Not for Britain or any of the European Crowns.

As your post mentioned about the essence of ww1. Too many of the minority of Irish who take any interest are all too readily convinced by pro unionists and bias journalists like myers or bias and selectively simplistic politicians like mary ann o'brien and a few others.
They want the world to believe in their own rewriting of the Irish in WW1 and WW2. Myers and others would have all Irish of WW1 aand before and after as serving King and Britain, if not devout loyalists.

Unfortunately for the bias, History does no come better than first hand reference!
Kettles, who (unlike armchair colonel myers or any other current bias British unionist) were involved in the war.
It terms of understanding this bit of Irish History and the general motivations of Irish volunteers, Kettles' word is more important.

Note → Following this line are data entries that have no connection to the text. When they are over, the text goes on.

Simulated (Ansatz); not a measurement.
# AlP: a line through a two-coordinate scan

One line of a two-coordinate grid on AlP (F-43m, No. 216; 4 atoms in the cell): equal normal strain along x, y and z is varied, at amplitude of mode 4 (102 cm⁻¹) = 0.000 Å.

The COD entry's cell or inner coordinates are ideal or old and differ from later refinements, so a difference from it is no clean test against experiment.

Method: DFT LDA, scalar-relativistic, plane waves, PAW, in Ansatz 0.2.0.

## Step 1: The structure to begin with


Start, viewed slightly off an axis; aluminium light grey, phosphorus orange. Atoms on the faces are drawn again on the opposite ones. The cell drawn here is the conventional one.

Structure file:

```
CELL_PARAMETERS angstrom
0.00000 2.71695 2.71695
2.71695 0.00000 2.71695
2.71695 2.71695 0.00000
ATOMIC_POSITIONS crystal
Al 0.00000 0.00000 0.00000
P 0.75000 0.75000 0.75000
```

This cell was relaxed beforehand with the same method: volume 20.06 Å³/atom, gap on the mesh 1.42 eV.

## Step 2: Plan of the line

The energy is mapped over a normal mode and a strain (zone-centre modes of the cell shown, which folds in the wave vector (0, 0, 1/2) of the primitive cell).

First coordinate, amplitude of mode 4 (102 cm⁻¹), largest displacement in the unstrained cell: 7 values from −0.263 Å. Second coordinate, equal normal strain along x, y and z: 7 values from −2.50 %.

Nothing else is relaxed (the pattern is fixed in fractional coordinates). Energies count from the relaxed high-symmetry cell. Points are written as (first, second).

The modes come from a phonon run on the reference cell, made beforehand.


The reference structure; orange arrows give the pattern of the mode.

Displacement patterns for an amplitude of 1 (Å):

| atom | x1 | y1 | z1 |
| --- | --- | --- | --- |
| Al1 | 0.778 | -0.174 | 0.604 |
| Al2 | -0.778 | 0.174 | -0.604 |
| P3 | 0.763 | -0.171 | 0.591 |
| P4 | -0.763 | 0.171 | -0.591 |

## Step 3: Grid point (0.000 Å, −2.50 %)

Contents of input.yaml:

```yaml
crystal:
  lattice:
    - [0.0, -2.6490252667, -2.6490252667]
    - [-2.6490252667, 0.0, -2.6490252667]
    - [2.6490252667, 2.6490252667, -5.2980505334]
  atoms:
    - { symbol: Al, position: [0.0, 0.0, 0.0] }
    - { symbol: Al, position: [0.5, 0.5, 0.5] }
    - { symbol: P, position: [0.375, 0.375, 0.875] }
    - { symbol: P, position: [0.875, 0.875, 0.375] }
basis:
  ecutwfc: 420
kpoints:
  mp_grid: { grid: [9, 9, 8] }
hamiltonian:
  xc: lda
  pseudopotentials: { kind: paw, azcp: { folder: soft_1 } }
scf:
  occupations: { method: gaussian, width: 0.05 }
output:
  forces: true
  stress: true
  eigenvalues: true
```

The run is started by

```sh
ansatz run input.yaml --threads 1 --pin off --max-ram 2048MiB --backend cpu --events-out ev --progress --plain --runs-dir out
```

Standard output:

Because of Kettle and others, there is no credible rewriting of the Irish volunteer reasons to go to war, because Kettle was one of the main recruiters for Irish call to arms for World War One. Tom Kettle was the main recruiter of Irish World war one volunteers, so when he says clearly.

Know that we fools, now with the foolish dead,
Died not for flag, nor King, nor Emperor,—
But for a dream, born in a herdsman's shed,
And for the secret Scripture of the poor.


We can take it (and as you state, the essence) as the real history.
They fought as Irishmen for Ireland and not for Britain or any British so called royal, the reality of all such are = descendants of or personally active in organised crimes.